With the swearing in of San Francisco interim Sheriff Vicki Hennessy on Wednesday, Mayor Ed Lee hoped to steer the city clear of the sideshow of embattled Sheriff Ross Mirkarimi’s domestic violence case.
“It’s been my intention and I believe the intention of the rest of the city to get to work,” said Lee immediately after administering the oath of office to Hennessy.
But despite Lee’s intentions to avoid distraction, the city’s murkiest days may lie ahead.
Just before the swearing-in, the city served Mirkarimi with misconduct charges, officially suspending him from the office he’s held since January. The move sets in motion the legal and political maneuvering likely to foreshadow a spectacle unlike the city has ever witnessed.
The first stop on the Mirkarimi express is before the city’s Ethics Commission. The five-member board will hear the case for Mirkarimi’s permanent removal from the job as Sheriff. John St. Croix, Executive Director of the commission said a public hearing could take place as soon as five days after the charges were served, though it will more likely be weeks. St. Croix expects the hearing to take place in early April.
The hearing would last at least a day, he said. The corruption case against former San Francisco Supervisor Ed Jew lasted two days.
The commission has yet to determine the format for Mirkarimi’s hearing. It may include witnesses and evidence, such as the now-infamous videotape of Mirkarimi’s wife Eliana Lopez reportedly showing her bruised arm to neighbor Ivy Madison.
The five-member Ethics Commission, mostly made-up of attorneys, would then forward its recommendation on whether or not Mirkarimi should be removed to the Board of Supervisors, where Mirkarimi served two terms. No matter which way the Ethics Commission decides, the final decision ends up with the board.
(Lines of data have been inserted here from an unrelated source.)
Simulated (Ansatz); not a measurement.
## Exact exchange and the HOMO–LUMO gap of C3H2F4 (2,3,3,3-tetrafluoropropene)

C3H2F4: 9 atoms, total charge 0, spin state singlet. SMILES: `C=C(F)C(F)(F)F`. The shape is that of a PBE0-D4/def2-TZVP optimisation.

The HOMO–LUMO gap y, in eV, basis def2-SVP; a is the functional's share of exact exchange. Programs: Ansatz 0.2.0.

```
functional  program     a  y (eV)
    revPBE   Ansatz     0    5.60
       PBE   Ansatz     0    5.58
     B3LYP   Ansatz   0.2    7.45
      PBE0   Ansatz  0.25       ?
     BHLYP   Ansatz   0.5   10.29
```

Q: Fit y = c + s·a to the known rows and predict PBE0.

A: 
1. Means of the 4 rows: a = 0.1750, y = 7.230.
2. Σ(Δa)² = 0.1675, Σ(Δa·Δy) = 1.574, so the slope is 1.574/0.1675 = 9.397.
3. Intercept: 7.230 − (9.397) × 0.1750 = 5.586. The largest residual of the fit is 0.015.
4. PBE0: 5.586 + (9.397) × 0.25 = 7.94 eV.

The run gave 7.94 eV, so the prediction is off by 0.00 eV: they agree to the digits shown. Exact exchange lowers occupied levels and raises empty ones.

“The train has left the station and is barreling down the tracks,” said Democratic Strategist and former Mayor Gavin Newsom spokesman, Nathan Ballard.
Ballard said the hearing before the supervisors sets-up an unusual political scenario.
“The Board of Supervisors will be the judge and jury for Ross Mirkarimi,” said Ballard, “their old colleague, and in many cases, their own friend.”
Ballard expects the board hearing to become a spectacle, minus many of the rules of a traditional court.
“In a case that will have certain ground rules,” said Ballard, “but not the strict rules that you’re going to see in a court of law.”
St. Croix said once the board receives the case, supervisors will have 30 days to render their decision. Because the city’s charter doesn’t lay out a specific format for such hearings, the board will have some wiggle room on how to format its proceedings.
Again, the videotape of Eliana Lopez could possibly become evidence. It would take nine of the eleven supervisors to pass a permanent ousting of Mirkarimi.
Already adding some spice to the mix, is word Mirkarimi may seek a court injunction to try and delay his suspension. Calls to his new attorney, David Waggoner were not returned.
Whatever the outcome, it’s clear that even as Mayor Lee tries to veer the city’s official tires back on track, a twisty and vicious road lays ahead.